To calculate total vapour pressure of a solution

Question: 1 mole each of A and B were mixed to obtain an ideal solution of which one mole went to the vapour phase at equilibrium. If $$P°_\mathrm{A} = \pu{100 torr}$$ and $$P°_\mathrm{B} = \pu{900 torr}$$, then $$P_\mathrm{S}$$ would be?

For the above question, I first calculated vapour pressure of A and B which came out to be $$\pu{50 torr}$$ and $$\pu{450 torr}$$ respectively (using $$P°_\mathrm{A} × X_\mathrm{A}$$ where $$X_\mathrm{A}$$ is mole fraction of A) and then I calculated vapour pressure for A and B in vapour phase which came out to be $$0.1$$ and $$0.9$$ respectively, so the amount remaining in the liquid phase will be $$\pu{0.9 mole}$$ for A and $$\pu{0.1 mole}$$ for B, according to which the $$P_\mathrm{S}$$ should be $$\pu{180 torr}$$, but the answer provided is $$\pu{300 torr}$$, am I missing something? (also see the image below for better understanding of my approach).

Any help is appreciated! Thanks in advance!

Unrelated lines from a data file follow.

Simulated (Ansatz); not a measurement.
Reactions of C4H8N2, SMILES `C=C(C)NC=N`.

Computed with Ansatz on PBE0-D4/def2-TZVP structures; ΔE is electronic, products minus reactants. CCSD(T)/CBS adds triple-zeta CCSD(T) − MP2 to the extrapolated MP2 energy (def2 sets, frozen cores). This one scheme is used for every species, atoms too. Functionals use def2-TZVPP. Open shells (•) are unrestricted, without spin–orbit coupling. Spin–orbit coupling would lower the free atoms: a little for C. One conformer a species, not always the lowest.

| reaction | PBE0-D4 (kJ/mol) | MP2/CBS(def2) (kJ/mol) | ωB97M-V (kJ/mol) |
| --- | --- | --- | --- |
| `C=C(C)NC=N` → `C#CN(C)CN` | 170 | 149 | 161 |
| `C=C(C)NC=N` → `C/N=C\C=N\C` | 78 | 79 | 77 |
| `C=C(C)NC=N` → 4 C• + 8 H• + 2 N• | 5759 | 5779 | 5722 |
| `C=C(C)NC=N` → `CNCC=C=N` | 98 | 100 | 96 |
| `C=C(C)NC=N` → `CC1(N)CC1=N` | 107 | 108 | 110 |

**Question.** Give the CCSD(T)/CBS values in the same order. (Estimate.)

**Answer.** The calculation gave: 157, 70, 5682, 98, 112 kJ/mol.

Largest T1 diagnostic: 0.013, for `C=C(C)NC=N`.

• Could you please type out what you have written instead of posting an image? This is because images are not searchable, and harder to read. – Shoubhik R Maiti Apr 19 at 9:19
• I'm really sorry for that, actually i am pretty bad with message formatting, and i was running out of time so i decided to add an image instead, i'll redo that with a pen and replace the image as i get time. Thanks for pointing out. – kanishk6103 Apr 19 at 16:04
• Images are discouraged. Please use mathjax/mhchem, see Notation basics and How can I format math/chemistry expressions on Chemistry SE. See also Math SE MathJax tutorial. – Buck Thorn Apr 20 at 6:55

The starting point to solve the problem is Raoult's law. For each component we can write that the vapour pressure (related by Dalton's law to the total pressure) is equal to the product of the mole fraction in the solution and the vapour pressure of the pure component:

$$y_iP_S = \chi _i P^{\circ} _i$$

You can exploit the fact that the molar amounts in the problem are particularly tidy:

\begin{align} n_{1l} + n_{1g} &=1 \\ n_{2l} + n_{2g} &=1 \\ n_{1g} + n_{2g} &=1 \end{align}

So that for the first component: \begin{align} y_1 &= n_{1g} \\ \chi _1 &= n_{1l} \\ \rightarrow n_{1g}P_S &= n_{1l}P^{\circ}_1 \\ \rightarrow n_{1g}P_S &= (1-n_{1g})P^{\circ}_1 \\ \rightarrow P_S &= \frac{(1-n_{1g})P^{\circ}_1}{n_{1g}} = \frac{n_{2g}P^{\circ}_1}{(1-n_{2g})} \tag{1}\label{eq:firstcomponent} \end{align}

For the second component we can similarly write \begin{align} y_2 &= n_{2g} \\ \chi_2 &= n_{2l} \\ \rightarrow n_{2g}P_S &= n_{2l}P^{\circ}_2 \\ \rightarrow n_{2g}P_S &=(1-n_{2g})P^{\circ}_2 \\ \rightarrow P_S &=\frac{(1-n_{2g})P^{\circ}_2}{n_{2g}} \tag{2}\label{eq:secondcomponent} \end{align}

Equating the expressions for $$P_S$$ in \eqref{eq:firstcomponent} and \eqref{eq:secondcomponent} and rearranging terms we can write a quadratic equation in $$n_{2g}$$ whose solution can be inserted back into the expression for $$P_S$$.